The New Relationship Post
Sometimes I feel like I'm not in control.Of anything. The traffic, my emotions, my relationships with other people, my pets, bad luck, good experiences, my LIFE.
I feel like total crap today. I feel sick to my stomach. I feel tired. I feel unmotivated. I feel not pretty.
And I feel...powerless to change any of that.
I feel things spiraling away from me. I can't seem to put my mind to anything and keep it.
I fear that I'm too easily manipulated by others. I don't know who to trust. And I'm not putting enough stock in the people who have already proven their trust to me.
I like to believe what makes me feel good. I like to believe what makes me feel safe. I like to believe that the easy way is the right way.
None of this is true though, is it?
I think a lot of my uneasiness is stemming from the fact that I am starting a new relationship. With a guy, yes. A guy I met in "real life."
Yes, it happened (!!!). I met someone (!!!). And I've been riding on this giddy feeling ever since. But it's starting to dissipate now, and the fear is kicking in... :-(
I don't want to make myself vulnerable. The strange part is, it's usually just the opposite for me. I'm usually guarded. I'm usually "safe" because I don't put too much of myself into the equation.
But now, after almost a year of being "single," I am so eager to be involved in this type of relationship. Too eager, perhaps. Am I jumping head first into this because I am lonely? Or because it's right? Because I am needy and insecure? Or because it's actually healthy for me?
I feel myself depending on him a little bit. And that really really scares me. I don't like putting expectations on people because inevitably they'll never live up to said expectations. The problem is...I expect a lot. Perhaps too much.

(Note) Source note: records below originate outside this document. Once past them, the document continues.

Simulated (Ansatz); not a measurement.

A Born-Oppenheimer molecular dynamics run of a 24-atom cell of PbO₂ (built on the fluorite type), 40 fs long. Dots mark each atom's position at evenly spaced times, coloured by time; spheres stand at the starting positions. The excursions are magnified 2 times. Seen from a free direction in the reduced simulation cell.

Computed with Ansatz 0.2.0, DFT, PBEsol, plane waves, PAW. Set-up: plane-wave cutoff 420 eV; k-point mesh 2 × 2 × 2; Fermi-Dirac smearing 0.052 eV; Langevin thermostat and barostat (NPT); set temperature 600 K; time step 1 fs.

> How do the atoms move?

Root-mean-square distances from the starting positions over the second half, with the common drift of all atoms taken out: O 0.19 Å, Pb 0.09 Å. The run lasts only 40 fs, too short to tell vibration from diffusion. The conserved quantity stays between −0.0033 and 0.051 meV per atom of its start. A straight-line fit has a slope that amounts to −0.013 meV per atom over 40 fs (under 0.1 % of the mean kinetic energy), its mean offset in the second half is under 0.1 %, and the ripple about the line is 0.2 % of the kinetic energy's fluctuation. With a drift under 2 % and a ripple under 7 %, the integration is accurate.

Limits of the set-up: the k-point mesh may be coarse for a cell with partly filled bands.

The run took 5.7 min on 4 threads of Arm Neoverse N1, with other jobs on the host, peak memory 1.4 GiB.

This guy's not perfect. Of course, I don't think anyone is. But is he perfect enough for me? Is our social and physical chemistry enough? The spark is there this time, but is all the other stuff there? Should I be having these insecure and fearful feelings this early on? What does that mean?
I love being with him. But I can't help feeling that my life was a whole lot easier without anyone else in the equation. Is that a bad thing?
I have so many questions. How do I possibly answer them?